Well, when all is said and done, I've rated a 'B-' in the Fundamentals of Culinary Arts. I did great on the written test (The four basic elements of a stock are cold liquid, nourishing elements, aromatic vegetables, and seasonings. The five leading sauces are bechamel, espagnole, tomato, veloute, and hollandaise. Don't memorize that if you're not in an American Culinary Federation program because other courses will list a different five sauces... ) Anyway. The practicals did not go so well.
The cooking practical, well. Understand, I have to prepare an eggs benedict at some point, and then prepare the fried fish / french fries / potato salad / coleslaw dinner plate. I have 3 hours in which to do this, working in a 4x4 prep area, sharing a 5 burner stove (6 burner but one doesn't always light) with at least one, sometimes two people, and with extremely limited equipment and the pot sink 50 feet away. Plus, I have to first get and place in my prep area everything refrigerated that I'm going to need because the walk-in refrigerator is supposedly going to be locked. 'Potentially Hazardous Foods' (in this case fish and eggs) must be chilled with ice. (The iron chefs, btw, have 1 hour, but 3 people, and an excellent kitchen.)

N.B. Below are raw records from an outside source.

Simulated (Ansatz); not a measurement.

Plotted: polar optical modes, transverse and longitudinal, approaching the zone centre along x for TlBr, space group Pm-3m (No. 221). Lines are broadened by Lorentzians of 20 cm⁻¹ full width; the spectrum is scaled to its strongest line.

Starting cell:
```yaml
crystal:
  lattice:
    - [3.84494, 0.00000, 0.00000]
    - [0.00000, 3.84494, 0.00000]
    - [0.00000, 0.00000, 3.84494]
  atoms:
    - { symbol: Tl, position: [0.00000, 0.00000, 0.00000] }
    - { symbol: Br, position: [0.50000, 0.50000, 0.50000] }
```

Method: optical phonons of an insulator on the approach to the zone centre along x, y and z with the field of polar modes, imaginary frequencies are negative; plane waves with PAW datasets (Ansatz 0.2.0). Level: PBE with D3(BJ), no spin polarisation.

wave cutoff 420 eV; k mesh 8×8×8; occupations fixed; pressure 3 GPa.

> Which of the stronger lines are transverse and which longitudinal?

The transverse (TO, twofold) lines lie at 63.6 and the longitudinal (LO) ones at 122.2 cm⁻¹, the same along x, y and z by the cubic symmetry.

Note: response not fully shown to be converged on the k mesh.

I didn't grab five bowls at the very beginning, so I had to keep washing the same bowl over and over (100 feet of walking each wash); plus my mayonnaise took me 45 minutes, which is too long, but at least it didn't break. Still, I took too much time with things and in the end was rushed to finish up and my plans kind of fell apart. I was under the impression we used panko bread crumbs for the fish breading (which tastes just great, btw) but apparently we were supposed to use regular bread crumbs. Plus, somewhere in there, I was supposed to have butchered a chicken even though it wasn't on my menu, just to show the chefs that I had done it. I didn't learn this until after the exam was closed. In the end, the potato salad never got made because I hadn't cooked the potatoes as plating came rushing up. Ow. Anyway, I need to get faster at making mayonnaise (among other things); an additional 20 minutes of time spent on other things would have made a tremendous difference in the final results.
Knife cuts are another thing I need to get faster at. A separate day, we had an hour and 15 minutes to - first set up the work area with sanitizing solution and rag, 'useable' and 'non-usable' waste containers, secured cutting board, etc, and then concasse a tomato (peel, seed, and chop), slice onion, brunois (extra-small dice) onion, make 4 different size cuts of carrots, two different size cuts of potato, as well as the tourne - birdsbeak carved into oblongs - of potato and carrot ; segment an orangee, and chop half a quart of mirepoix (onion, celery, carrot in a 2:1:1 ratio). I completed everything except the carrot tourne, orange segmenting, and half-quart of mirepoix, but some of it was very rough.
Given time, I can make near perfect cuts, however, we weren't given time. And I lost time off the front because of the snowstorm - I left early, but it was really, really awful on the roads. Traffic on a 65 mph highway was moving 45, and often only one lane was navigable. Fortunately it cleared as I got closer, and in the end I was only a couple minutes late. But the door was locked,and I had to walk around the building to another door. And the clock for the exam started at 6:30 - the time class nominally begins - but I still had to get my apron and cravat on, and get my marker and thermometer into the side pockets, etc. "Full uniform." Then my teammate (although exams are individual, still, he's been my teammate all semester) had no thermometer and needed to borrow money from me to get a new one from the vending machine, so I delayed another couple minutes to go back to my desk and dig around for my spare thermometer, give up on that and lend him the cash instead. Ultimately, I only had a little under an hour to do my knife cut practical, about 50 minutes to actually cut after the set up steps. Ehhh.
Speed will be essential in a professional kitchen, of course, so it does make sense for the exam to have time pressure; and clearly I'm going to need to get a lot faster. Anyway, this time pressure for the exams was significantly more than in any of the class practical work before had been, and I wasn't really ready for it. Let me try twice more and I'd probably be able to ace it, but practical exams don't work that way...
Ah, well. All done now, passing grade recorded. Next up, 'Purchasing and Receiving' and showing up half an hour earlier, 6am start time.